Friday, March 11, 2016

Look forward and up, always.

Something that I’ve realized about myself since I’ve moved out to Utah is that I am absolutely, 100%, terrible at hiking. Utah has probably about a billion different hiking/walking trails to choose from, and they are all incredibly beautiful! The trees and the waterfalls and the gorgeous secret fields that you find, ah, it’s amazing. So when I think about going, I think “Man, I love to go hiking!”

Until I’m actually hiking.

Then, I wonder why I’m doing this. It’s difficult, and sometimes it’s really dirty, and it freaks me out to no end, especially when I’m by myself, because I’ve discovered that I am pretty darn terrified of mountain lions. Keep in mind, I’ve never actually seen a mountain lion (or even a paw print for that matter), but the fact that they even exist sometimes freaks me out enough that I don’t want to go at all.

However! I feel very strongly that one of the best ways to feel the Spirit, and to receive revelation, is to be out in nature, so I go anyway. The biggest thing I’ve realized while hiking, is that hiking is very much like following the gospel. But the gospel is harder.

Before I hike up a mountain, I like to stop before the trail starts, and see the end goal, so that I can keep that in mind while I’m killing myself. There’s a mountain in Provo, Utah that is called Y Mountain, and it has a huge “Y” (for BYU) on it, which is usually that part that people hike to. The Y Trail is probably the hardest workout that I have ever done, but every time I do it, and make it to the top, it’s worth it. You can see for miles and miles. When you go at night, it’s like you’re looking down on a million little stars when you’re looking at the city light. It’s beautiful, but the hike up is really awful. I imagine that celestial glory is much like this, but way better!

This life is so hard, and sometimes, maybe all the time, it’s overwhelming. It seems like there are so many things that you need to do, so many things that you’re missing out on, and throwing the gospel in there honestly sometimes makes it harder. Christ’s church is not an easy church to be a part of, but it wasn’t meant to be.

Like hiking, when you’re doing all that you can to follow the gospel exactly, it hurts. You will get sore and want to stop, and you will question at some point why you’re putting yourself through all of this. Unlike hiking a mountain, if you’re following the commandments then at one point, or multiple points in your life, you’ll also have people pushing you, shouting at you sometimes, to leave, to turn back and abandon the gospel, and that can be, and probably will be the most difficult thing. But I can promise you, and Heavenly Father promises you, that if you follow his commandments, if you do everything that you can to learn what you need to and get back to him, you will be blessed beyond anything you can imagine.

Seriously, I think it’s promised in the Book of Mormon about 500 times.

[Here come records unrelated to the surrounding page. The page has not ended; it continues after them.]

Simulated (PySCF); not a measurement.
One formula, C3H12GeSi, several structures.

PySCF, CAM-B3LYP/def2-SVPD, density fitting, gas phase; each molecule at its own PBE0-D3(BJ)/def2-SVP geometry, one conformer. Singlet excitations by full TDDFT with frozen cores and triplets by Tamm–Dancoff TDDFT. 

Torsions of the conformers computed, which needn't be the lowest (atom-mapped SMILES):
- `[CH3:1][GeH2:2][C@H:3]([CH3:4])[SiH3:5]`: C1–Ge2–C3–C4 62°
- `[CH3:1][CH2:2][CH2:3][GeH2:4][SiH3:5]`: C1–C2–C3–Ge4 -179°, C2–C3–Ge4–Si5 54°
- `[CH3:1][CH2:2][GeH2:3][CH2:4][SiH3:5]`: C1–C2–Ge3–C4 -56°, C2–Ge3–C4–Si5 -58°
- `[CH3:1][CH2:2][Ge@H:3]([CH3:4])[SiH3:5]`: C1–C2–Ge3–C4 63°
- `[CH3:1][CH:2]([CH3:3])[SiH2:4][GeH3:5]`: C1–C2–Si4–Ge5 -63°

I have a friend of a friend who suffers from pretty severe depression. This friend of my friend is constantly battling this, yet she still finds a way to make it to church every Sunday, and fulfill her calling. Because of her depression, she’s unable to feel the Spirit the way that she normally would, and to me that would be the most difficult trial that I could go through. This girl was once asked, “How do you do this? You’re struggling so much, but you still are always trying, and always moving forward? How? And why?” The girl’s response is one that I’ll always remember. She said, “I can’t feel the Spirit now, but I remember when I could. And through all of this, I’ll hold on to that memory, and be motivated by what I once knew to be true, and what I’ve once felt.”

How amazing is that? I hope one day to be as strong as this girl. There have been a lot of times within the past three years (almost) that I’ve wanted to give up totally and revert back to what my old life was like. Everyone goes through that I think. But something that you have to remember is that you are absolutely never ever alone. Heavenly Father loves you more than you could ever imagine, and nothing will ever change that! No matter how much you back track, no matter how much you think you don’t deserve it, no matter how many scraped knees and broken arms you get on the way up this mountain, he will always be right next to you, helping you along the way, and encouraging you, if you will only listen.

I love this quote by one of our apostles, Jeffrey R. Holland, that says “Don’t you give up. Don’t you quit. You keep walking, you keep trying, there is help and happiness ahead…It will be alright in the end. Trust God, and believe in good things to come.”

I think one of Satan’s very best tricks is that he makes us believe that because of our mistakes in the past, that we are not enough in the present. Don’t listen to him! You are enough! You are loved! And I know that when you get to the end of this trial, and this very long journey, you’ll know that everything you’ve done and sacrificed was completely and totally worth it. We need opposition to know true happiness.


So keep climbing, even though it hurts. Keep looking forward, even if you want to turn around and go home. Wipe away the sweat, and the tears, and push harder than you ever have. It’s hard, but you will get there. I promise!